“Our Country's Good” at the Guthrie: Art, Hope, and Change

Whether a convict (or any of us) can truly change, and whether true redemption is possible, are the profound questions that run below the surface of Our Country’s Good, presented by the British companies Out of Joint and Octagon Theatre Bolton at the Guthrie. Timberlake Wertenbaker’s historical drama, based on Thomas Keneally’s novel, The Playmaker, takes place in an Australian penal colony amid government officials who don’t believe that prisoners can possibly transform into better people.

Still, the colony’s governor early on links theater to civilization itself, and this is essentially the theme for what follows. The criminals are given the opportunity to become better people, or at least (for some) to avoid hanging, by taking part in a play directed by Lieutenant Ralph Clark (Nathan Ives-Moiba); Clark only takes the job as director to gain brownie points from his superiors, but ends up believing in, and even loving, the convicts as equals.

Getting there doesn’t come easy. Clark’s convicts can neither read nor act. Rehearsals are counterproductive at best, and his actors keep disappearing. Through this chaos, director Max Stafford-Clark’s production relies on very straightforward scene/set changes, and actors tackling multiple parts—22 roles by 10 actors who switch onstage identities with impressive ease.

Anna Tierney, who plays both Lieutenant Johnston and Duckling Smith, is among performers who evoke themes of change, power, and inequality—evoking struggles both universal and particular to women. At times on opening night, it was hard to know whether or not to laugh when derogatory and abusive sentiments were directed at female performers as part of the story—it seemed symbolic of women’s historic silence, and walked a line between crude humor and downright meanness. 

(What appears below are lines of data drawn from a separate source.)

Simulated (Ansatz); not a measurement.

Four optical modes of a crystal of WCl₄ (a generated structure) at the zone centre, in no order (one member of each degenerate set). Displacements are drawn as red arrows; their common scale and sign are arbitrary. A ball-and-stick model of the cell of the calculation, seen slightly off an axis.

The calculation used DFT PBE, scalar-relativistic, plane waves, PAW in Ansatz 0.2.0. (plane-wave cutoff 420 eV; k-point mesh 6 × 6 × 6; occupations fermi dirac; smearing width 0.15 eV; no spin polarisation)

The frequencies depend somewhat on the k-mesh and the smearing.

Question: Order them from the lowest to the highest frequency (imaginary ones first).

There’s vast comic relief here throughout scenes that are not always the easiest to watch. Liz Morden (Kathryn O’Reilly), for instance, one of the female convicts, at one point is faced with execution by hanging even after she said convincingly protests her innocence. We see supposed leaders who are opposed to the rehabilitation of convicts on any human level—in their mind, once a convict, always a convict.

Our Country’s Good walks a mix of strong emotions with poignant depth, reminding us how often life’s darkness is dealt with using humor as a defense mechanism. (Prisoner Dabby Bryant, played by Victoria Gee, is always laughing at something, appropriate or not, in the corner during rehearsals.) Finally, we feel that people can indeed hope to change, and leave with the hopeful sense that the country in everyone’s heart is, at least potentially, good.